Written by on Feb 16, 2015. Posted in Production News

World War One TV drama Gallipoli films Melbourne as Ottoman Turkey

New Australian TV miniseries Gallipoli filmed in Victoria, south-eastern Australia. The drama tells the story of the Allies' failed World War One campaign of 1914 in Ottoman Turkey that cost 100,000 lives, including those of 8,700 Australian soldiers.

Victoria locations doubled for the Gallipoli Peninsula for the new TV series, with most of the shoot taking place within 50 km of Melbourne’s city centre.

“The locations were chosen for their resemblance to the Gallipoli Peninsula and for authenticity when it came to how difficult the terrain was to navigate and traverse,” explains Nicci Dillon, the production’s Location Manager.

“We used actual photographs from the Australian War Memorial archives as references for our searches for locations. It was ‘thinking outside the box’ time and my team of myself and scout Andrew Perry hit the road. We damaged beyond saving both of our vehicles in the process and got caught trespassing on numerous occasions in our search for the perfect locations.”

We had torrential rain when we were at our trench sets and they turned into sludge pits. You slid around set more than walked around it.

Nicci Dillon, Location Manager

Mornington Peninsula south of Melbourne offered many of the main filming locations, as the land and coastline closely resembled the Gallipoli Peninsula. Access was a challenge as many locations were very remote and rough landscapes.

As with the Western Front in Europe, the Gallipoli campaign was characterised by brutal trench warfare, so set building to this effect became a major production element.

The Gallipoli production team built a network of trenches at the Werribee International Shooting Complex west of Melbourne, and this became the project’s largest set build.

“The safety and sound protection mounds built around the rifle ranges provided a fantastic base to construct the trenches on both sides with a ‘no-man’s land’ in between at the actual distance described in the war records,” Dillon adds.

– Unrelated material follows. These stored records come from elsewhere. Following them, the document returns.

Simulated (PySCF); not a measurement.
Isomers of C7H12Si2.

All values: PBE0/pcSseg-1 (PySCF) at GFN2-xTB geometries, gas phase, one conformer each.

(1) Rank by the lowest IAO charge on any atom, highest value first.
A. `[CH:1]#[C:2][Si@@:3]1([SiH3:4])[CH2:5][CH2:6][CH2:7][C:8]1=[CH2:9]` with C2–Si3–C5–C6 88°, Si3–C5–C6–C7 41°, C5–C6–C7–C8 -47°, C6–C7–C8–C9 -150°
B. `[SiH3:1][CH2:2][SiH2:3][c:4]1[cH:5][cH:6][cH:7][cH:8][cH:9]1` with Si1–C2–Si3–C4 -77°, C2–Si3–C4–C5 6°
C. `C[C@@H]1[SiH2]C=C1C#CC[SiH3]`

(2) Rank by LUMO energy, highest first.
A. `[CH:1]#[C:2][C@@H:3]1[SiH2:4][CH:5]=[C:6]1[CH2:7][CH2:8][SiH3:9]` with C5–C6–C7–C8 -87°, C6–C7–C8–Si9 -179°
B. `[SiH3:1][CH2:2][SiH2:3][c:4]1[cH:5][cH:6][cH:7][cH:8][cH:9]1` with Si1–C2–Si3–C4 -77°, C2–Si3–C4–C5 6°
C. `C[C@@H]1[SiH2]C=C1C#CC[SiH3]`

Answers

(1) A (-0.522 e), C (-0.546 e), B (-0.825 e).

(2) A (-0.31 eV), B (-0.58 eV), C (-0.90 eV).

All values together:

“The height of these mounds, which sat atop a very flat landscape, also made it easier to add post-production visual effects.”

Weather proved an added challenge over the course of the shoot, with cast and crew affected by varying extremes, from baking heat to torrential rainfall.

“Our first few days were so hot and the sets were up in the hills with baking sun beating down on everyone,” Dillon recalls.

“There was no shade and no escape from the heat. The crew had it bad but the cast was running up and down these ridiculously steep hills in leather-soled shoes and heavy woolen uniforms. It was madness.

“We had torrential rain when we were at our trench sets and they turned into sludge pits. You slid around set more than walked around it. The unit base would be underwater and everything would be caked in mud that just stuck like clay.”

Gallipoli is currently screening in Australia and is one of several TV dramas marking the centenary of the military campaign.

ANZAC Girls screened last year and looked at the women who served in the Australian Army Nursing Service. Deadline Gallipoli looks at the campaign from the perspective of war reporters who witnessed the fighting, and screens in April. Both productions doubled South Australia for the Gallipoli Peninsula.